New Trade Deal Brings Down Japan’s Tariff on US BeefEconomy
Japan and the United States concluded a bilateral trade deal in September 2019. Under the agreement, Japan will reduce tariffs on such agricultural and livestock products as beef, pork, and cheese to levels equivalent to the revised 11-nation Trans-Pacific Partnership, while the United States will eliminate or reduce tariffs on manufacturing goods, with the exception of automobiles and automobile parts.
One major reason why the agreement could be reached in an “unusually brief” period of just half a year (as described by one executive at a Japanese agricultural organization) was that the revised TPP came into effect on January 1, 2018. The deal, from which the United States withdrew, reduced the Japanese tariff on beef imports from Australia and other signatories from 38.5% to 27%, thus generating a 10% tariff gap compared to the rate on imports of US beef. This led to growing complaints within the US livestock industry that the competitive environment in Japan was unfair, and the US government pushed Japan for the early adoption of a similar deal. Both tariffs will continue to be gradually lowered to 9% in fiscal 2033.
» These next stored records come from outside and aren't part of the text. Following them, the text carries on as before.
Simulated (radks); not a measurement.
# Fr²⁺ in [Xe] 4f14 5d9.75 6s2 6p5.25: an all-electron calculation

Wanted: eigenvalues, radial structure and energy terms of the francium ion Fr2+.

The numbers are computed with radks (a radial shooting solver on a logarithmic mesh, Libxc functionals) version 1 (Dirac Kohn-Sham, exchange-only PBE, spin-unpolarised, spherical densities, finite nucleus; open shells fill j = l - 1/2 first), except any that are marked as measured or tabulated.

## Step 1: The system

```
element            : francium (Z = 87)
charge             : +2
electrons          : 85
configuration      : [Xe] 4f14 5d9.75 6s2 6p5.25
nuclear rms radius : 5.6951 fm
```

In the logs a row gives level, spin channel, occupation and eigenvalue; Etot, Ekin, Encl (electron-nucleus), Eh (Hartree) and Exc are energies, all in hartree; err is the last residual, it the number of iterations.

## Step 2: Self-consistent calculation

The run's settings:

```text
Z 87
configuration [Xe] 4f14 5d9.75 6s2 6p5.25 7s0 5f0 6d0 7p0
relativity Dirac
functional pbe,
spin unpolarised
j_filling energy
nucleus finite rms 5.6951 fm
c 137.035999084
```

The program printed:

The new tariff on US beef came into effect in January 2020. This change led major supermarket chains like Itō-Yōkadō and Aeon Retail to offer a number of promotions on US beef featuring price cuts of around 10% to 20%. Imports include brands like Angus Beef, which is popular for steaks. Government officials have said that the share of US beef within the Japanese market is likely to expand as a result of the deal.
Meanwhile, Japanese livestock farmers face a headwind from the rise in imports. According to government calculations, domestic beef production could face losses of up to ¥47 billion. In Hokkaidō and elsewhere, some agricultural associations are calling for increased government subsidies to help raise competitivity.